A tool for extracting and indexing spatio-temporal information from biographical articles in Wikipedia

Candidate: Emily Morton-Owens
Advisor: Ernest Davis

Abstract

The Kivrin program, consisting of a crawler, a data collection, and a front-end interface, attempts to extract biographical information from Wikipedia, specifically, spatio-temporal information--who was where when--and make it easily searchable. Some of the considerations standard to moving object databases do not apply in this context, because the texts by their nature discuss a discontinuous series of notable moments. The paper discusses different methods of arranging the crawler queue priority to find more important figures and of disambiguating locations when the same place name (toponym) is shared among several places. When lifespan information is not available, it is estimated to exclude sightings outside the person's plausible lifetime.

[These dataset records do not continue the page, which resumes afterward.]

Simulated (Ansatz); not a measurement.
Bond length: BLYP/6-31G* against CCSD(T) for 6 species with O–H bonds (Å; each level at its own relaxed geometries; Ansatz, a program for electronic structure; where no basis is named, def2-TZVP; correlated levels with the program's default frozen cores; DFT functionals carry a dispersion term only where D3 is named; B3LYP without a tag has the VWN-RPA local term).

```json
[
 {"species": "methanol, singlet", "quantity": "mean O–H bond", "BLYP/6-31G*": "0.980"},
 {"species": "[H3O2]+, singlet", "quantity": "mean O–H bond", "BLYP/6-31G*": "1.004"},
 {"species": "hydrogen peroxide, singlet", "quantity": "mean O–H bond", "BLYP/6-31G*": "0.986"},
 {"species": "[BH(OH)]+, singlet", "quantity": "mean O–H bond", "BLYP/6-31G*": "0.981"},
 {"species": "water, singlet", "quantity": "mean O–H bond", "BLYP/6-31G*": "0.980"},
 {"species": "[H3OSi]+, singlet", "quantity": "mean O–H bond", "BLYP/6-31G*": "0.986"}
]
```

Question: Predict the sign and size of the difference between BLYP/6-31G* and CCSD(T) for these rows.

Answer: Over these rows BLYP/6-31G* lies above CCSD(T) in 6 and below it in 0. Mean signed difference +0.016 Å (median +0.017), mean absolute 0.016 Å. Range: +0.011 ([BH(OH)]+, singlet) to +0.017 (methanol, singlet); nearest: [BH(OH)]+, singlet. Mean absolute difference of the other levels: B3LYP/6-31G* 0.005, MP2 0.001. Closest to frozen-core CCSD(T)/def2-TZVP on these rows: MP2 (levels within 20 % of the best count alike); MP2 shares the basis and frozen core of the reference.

The results are grouped by the number of sightings in the user's search range to minimize the visibility of false drops when they occur. Erroneous results are more visible in times and places where fewer legitimate sightings are recorded; the data is skewed, like Wikipedia itself, towards the U.S. and Western Europe and relatively recent history. The system could be most improved by using statistical methods to predict which terms are more likely personal names than place names and to identify verbs that precede location information rather than personal names. It could also be improved by incorporating the times as a third dimension in the geospatial index, which would allow "near" queries to include that dimension rather than a strict range.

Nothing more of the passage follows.